(urth) vanished people=Hieros

Gerry Quinn gerry at bindweed.com
Thu Nov 10 07:37:28 PST 2011



From: Marc Aramini 
Sent: Thursday, November 10, 2011 3:02 PM
To: The Urth Mailing List 
Subject: Re: (urth) vanished people=Hieros
--- On Thu, 11/10/11, Marc Aramini <marcaramini at yahoo.com> wrote:

> Can the moon be an asteroid or not? No? 
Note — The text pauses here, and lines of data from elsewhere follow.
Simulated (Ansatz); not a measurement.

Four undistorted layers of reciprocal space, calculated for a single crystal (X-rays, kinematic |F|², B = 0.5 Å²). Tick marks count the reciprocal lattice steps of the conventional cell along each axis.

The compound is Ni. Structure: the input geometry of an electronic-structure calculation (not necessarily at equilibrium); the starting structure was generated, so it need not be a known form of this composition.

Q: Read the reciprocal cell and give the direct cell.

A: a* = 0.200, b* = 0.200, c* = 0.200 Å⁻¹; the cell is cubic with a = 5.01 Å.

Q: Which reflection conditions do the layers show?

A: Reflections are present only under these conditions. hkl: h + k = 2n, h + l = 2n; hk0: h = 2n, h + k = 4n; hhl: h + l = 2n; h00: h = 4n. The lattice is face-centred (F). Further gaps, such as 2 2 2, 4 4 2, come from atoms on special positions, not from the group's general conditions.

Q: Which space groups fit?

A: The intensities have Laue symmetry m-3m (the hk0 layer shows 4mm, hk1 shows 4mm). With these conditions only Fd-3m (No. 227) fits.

I suppose it could be described as one, especially by someone who didn’t know where it originated.  The definition of ‘asteroid’ is a bit vague, but it’s generally thought of as a small body, too small to become a sphere due to its own gravitational force.
The largest asteroids are about 500 miles in diameter somewhat ellipsoidal – there are moves to categorise them as dwarf planets.  The Moon is over 2000 miles in diameter and spherical.  So it doesn’t really fit the picture if you expect an asteroid to be somewhat irregular in shape.
Also, the Moon’s gravity would render hollowing it out next to impossible.  And despite the Whorl being both large and of ill-defined size,  it is difficult to imagine that it could be as large as the Moon.
> > The passage of time makes it difficult to imagine that the
> > long sun whorl didn't go somehwere, unless it's not 300 but
> > 3000 years as the lost digit in Maytera's ruminations might
> > hint at - not enough information.  It seems to have
> > gone somewhere.

I’m guessing the intention is that it travelled for 300 years Whorl-time, but due to relativistic time dilation that was about 2000 years on Urth.  [A problem is that Sol seems to be visible, albeit dimly, in the skies of Blue, indicating a distance of less than a hundred light years.  Another is that if Typhon had that much energy at his disposal, solar dimming shouldn’t have troubled him.  But it’s in accordance with SF tropes, so I think we are probably intended to read it so rather than nit-pick the physics.  An alternative explanation is that the Whorl travelled at only a small fraction of light speed, in which case only 300 years passed on Urth also.]

> > I always saw it as an ark, too.

Well, a generation ship in SF *is* an ark.  But if the implication of ‘ark’ includes escape from a disaster, it doesn’t really work.  Typhon was surely at the height of his powers when he had it constructed.